Confessions of a D&D Nerd

Hello, my name is Lyndsey and I have recently started playing Dungeons and Dragons. (Hello, Lyndsey.) It’s been 3 days since I last played and I already miss it.

I never ever thought I would be a Dungeons & Dragons player. Growing up, D&D felt like the final frontier of Nerdom and I wasn’t a nerd in the stereotypical sense of the word (a theatre nerd and a bookworm, yes but not of the Sheldon variety).

But then in my teens I discovered Star Wars and fantasy novels. Han Solo rocked my adolescent world and my favourite thing to do was get lost in a magical literary universe. But I had a handle on it. I mean, everyone loves Star Wars, right? And a little fantasy never hurt anyone.

In my twenties, I started experimenting with shows like Buffy the Vampire Slayer and Firefly. I loved how I felt when I watched them. The escape. And the way that fantasy and sci-fi worlds can illuminate human nature and focus your moral compass by forcing you to ask yourself questions like “If I were to become a vampire, would I kill and suck dry the blood of all my family and friends?”

Eventually, this lead to an intake of Star Trek. I didn’t binge watch it, just a few episodes a week. And it was the Next Generation so it’s not like I was die-hard. This is what I told myself.

It was a slow transition into the World of Nerd and I didn’t really see it coming. I mean, I came from a normal home. Parents still together, average grades, family vacations, favourite movie was A League of Their Own, etc. My mom and dad often talked about the oddity of shows like Star Trek and I understood the ramifications but Buffy seemed harmless so how could Star Trek really do any damage?

Last year is when things started getting out of control. I started reading science-fiction novels and I even attended a Comic Con. Yes, a Comic Con. I saw Wil Wheaton and Felicia Day and Nathan Fillion and Levar Barton and they all just made it seem so cool, you know? And it just felt so good, so right.
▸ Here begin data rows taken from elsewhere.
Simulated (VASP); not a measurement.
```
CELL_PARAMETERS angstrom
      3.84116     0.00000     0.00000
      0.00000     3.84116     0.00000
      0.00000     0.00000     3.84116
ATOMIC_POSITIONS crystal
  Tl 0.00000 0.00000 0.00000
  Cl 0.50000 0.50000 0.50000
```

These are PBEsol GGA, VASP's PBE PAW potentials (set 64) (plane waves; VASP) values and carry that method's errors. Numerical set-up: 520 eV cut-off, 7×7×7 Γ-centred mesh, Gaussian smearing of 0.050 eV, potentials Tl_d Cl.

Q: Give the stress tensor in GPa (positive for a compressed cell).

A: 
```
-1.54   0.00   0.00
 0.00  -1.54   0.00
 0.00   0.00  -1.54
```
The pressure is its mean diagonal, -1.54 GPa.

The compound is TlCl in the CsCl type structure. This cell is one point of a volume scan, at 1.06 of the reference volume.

This brings us to the present. Recently, me and a few fellow nerds decided to try D&D. We were careful about it. We got the books and spent the first little while just building our characters. But then next thing you know, I am spending an entire Sunday writing a backstory for my character (whose name is Ravastine Loreweaver, a bard and a seer) and buying my own set of game dice. I don’t even know who I am anymore. Am I Ravastine or am I Lyndsey? And if I decide to get an Arcane Familiar in the form of an owl, should I name it Merlin? These sorts of questions have taken over my rational mind and have forced me to take a good long look at who I really am.

When I’m not playing D&D, I’m just as normal as the next Normal Josephine. I like to read trashy articles about Lindsay Lohan and watch YouTube videos of people falling off things. I like Drew Barrymore movies and I even own a juicer. But when I’m not juicing and watching Never Been Kissed, I’m someone else. I’m Ravastine Loreweaver, a spirited and charismatic minstrel who inspires my allies in battle, is good with a short sword, and enjoys a cup of ale at the local dwarf tavern. Perhaps I need to accept that this is just who I am. I’m too old for it to be a foolish youthful fancy. Maybe I can be Lyndsey and Ravastine Loreweaver. Maybe I can hold down a corporate job and get back the magical box that the evil necromancer stole.

So go ahead and judge me, world, for the D&D junkie that I am. Because if being Ravastine is wrong, I don’t want to be right.